The solid mounds of the large Stupas (or Chedis) are said to contain ashes of the Buddha. The smaller ones have those of the Thai kings.

On the back of the Buddha Temple has a large bronze image of the Buddha. It was brought here from the former Thai capital at Ayutthaya. Scenes from the Hindu epic Ramayana are carved into the outer base and inner doors.

The entrance and two side wings of the Buddha Temple enshrine smaller images of sitting Buddha. All images are gilded.

Built of brick and plaster, the image in the Reclining Buddha Chapel is gilded with gold leaf. It is more than 150 ft long and more than 50 ft high.

Mother-of pearl inlays depict the 108 auspicious characteristics of Buddha on the feet of the image.
A wall behind the image is lined with 108 bronze bowls to represent these auspicious characteristics. Devotees seek the Buddha’s blessings by dropping coins in these bowls.
Temple walls and doors are full of religious painting and ornamental embellishments.
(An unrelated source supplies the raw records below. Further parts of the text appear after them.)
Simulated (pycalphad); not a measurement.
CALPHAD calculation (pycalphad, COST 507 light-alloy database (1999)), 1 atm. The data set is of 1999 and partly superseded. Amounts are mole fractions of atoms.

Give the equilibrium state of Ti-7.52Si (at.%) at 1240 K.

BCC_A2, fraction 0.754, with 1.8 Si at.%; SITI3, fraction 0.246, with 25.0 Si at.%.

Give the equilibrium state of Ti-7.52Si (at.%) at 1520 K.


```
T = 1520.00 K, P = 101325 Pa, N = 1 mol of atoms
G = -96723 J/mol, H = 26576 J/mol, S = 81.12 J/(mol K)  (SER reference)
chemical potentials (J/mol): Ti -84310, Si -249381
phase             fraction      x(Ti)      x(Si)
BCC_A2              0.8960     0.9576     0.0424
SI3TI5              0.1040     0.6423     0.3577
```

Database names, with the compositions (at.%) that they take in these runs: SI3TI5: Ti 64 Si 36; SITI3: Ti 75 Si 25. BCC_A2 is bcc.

To complex also has its own Bodhi Tree, in a gated enclosure. Below the tree is a small open-air shrine. Doors of the enclosure have painted images of guardian deities.
Chinese giants guard the temple complex gates. Carved out of rocks, these statues are said to have been originally imported as ballast on ship trading with China.

Near the temple people were writing their wishes and prayers on clay tiles. The the tiles would be used in the renovation of th etemple-complex.
By the time we were done there, we were hungry.
We decided to have lunch at the Thai Cultural Complex. After tuk-tuk and subway rides, and considerable walking, when we finally located the Cultural Center, to our disappointment we found it had been closed.

Much exploration of the area on foot led us, finally around 6 p.m., to a place, where some of us had Pizza lunch. Others brought in food from the nearby fast-food joint.

Then we headed back to our hotel, to get ready for our 1:45 a.m. flight to Seoul, on our way back homes in the United States.

Finally, let me end this travel blog with a commentary on English language, entitled, “English is really crazy”, which I found in The New Light of Myanmar newspaper of Sunday, December
17, 2011:

“There is no egg in eggplant nor ham in hamburger; neither apple nor pine in pineapple. English muffins were not invented in England or French Fries in France. Sweetmeats are candies, while sweetbreads, which aren’t sweet, are meat…..quicksand can work slowly, boxing rings are square, and a guinea pig is neither from Guinea nor is it a pig.

“And why is that writers write, but fingers don’t fing, grocers don’t groce, and hammers don’t ham? If the plural of tooth is teeth, why isn’t the plural of booth beeth? One goose, 2 geese. One moose, 2 meese? One index, two indices? Is cheese the plural of choose?

“If teachers taught, why didn’t preachers praught? If a vegetarian eats vegetables, what does a humanitarian eat?

“In what language do people recite at a play, and play at a recital?

“Ship by truck, and send cargo by ship? Have noses that run, and feet that smell? Park on driveways, and drive on parkways? How can a slim chance and a fat chance be the same, while a wise man and a wise guy are opposites? How can the weather be hot as hell one day, and cold as hell another?

“When a house burns up, it burns down. You fill a form by filling it out, and an alarm clock goes off by going on,

“When the stars are out, they are visible, but whne the lights are out they are invisible.
And why, when I wind up my watch, I start it, but when I wind up this essay, I end it.”